These are appeals from judgments of the District Court for the Middle District of Pennsylvania. The appellee brought two actions in trespass against the appellant, one to recover damages for the death of her husband, and the other to recover for the death of her minor daughter. The death of each occurred as the result of a collision between the appellant's train and an automobile in which the decedents were riding. The cases were tried together. The first trial resulted in verdicts and judgments for the appellee. We reversed and ordered new trials. Delaware & Hudson Co. v. Stankus (C.C.A.) 66 F.2d 186. On the new trials, the jury again returned verdicts for the appellee. The appellant assigns as error the refusal of the trial court to direct verdicts for it. It contends that the appellee failed to establish negligence, and characterizes the appellee's evidence as to negligence as "negative." It therefore asked the court to charge:
"The testimony of the Plaintiff's only witness, John Zaller, that the train failed to give due warning of its approach by engine whistle or engine bell is negative testimony, which is contradicted by positive oral testimony of Defendant's witnesses."
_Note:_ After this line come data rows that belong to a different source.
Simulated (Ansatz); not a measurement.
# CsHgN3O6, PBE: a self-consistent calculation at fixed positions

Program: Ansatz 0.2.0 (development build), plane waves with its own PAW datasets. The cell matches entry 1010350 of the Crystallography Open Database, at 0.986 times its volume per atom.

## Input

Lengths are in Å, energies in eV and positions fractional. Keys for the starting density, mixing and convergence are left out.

Examination of the cases relied upon by the appellant to prove the lack of evidentiary value in negative testimony reveals that in each the testimony was properly so characterized. In the instant case, however, Zaller's testimony was positive. He testified, as a fact, that he was in a position where he could have heard a bell rung or a whistle blown, but that no bell was rung and no whistle was blown. Had Zaller merely testified that he did not hear a bell or whistle, that would properly have been termed negative testimony. We are of the opinion, however, that, where a witness testified that there was no bell rung and no whistle blown, that is positive testimony. Simons, Appellant, v. Phila. & R. Ry. Co., 254 Pa. 507, 98 A. 1080; Cubitt v. New York Central R.R. Co., Appellant, 278 Pa. 366, 123 A. 308; Sharpless v. Delaware, Lack. & West. R.R., Appellant, 286 Pa. 439, 133 A. 636. It may well be a question whether Zaller was worthy of belief. His credibility, however, was an issue for the jury and not for the court. The cases were fairly tried, and we find no reversible error in the rulings of the learned judge of the District Court.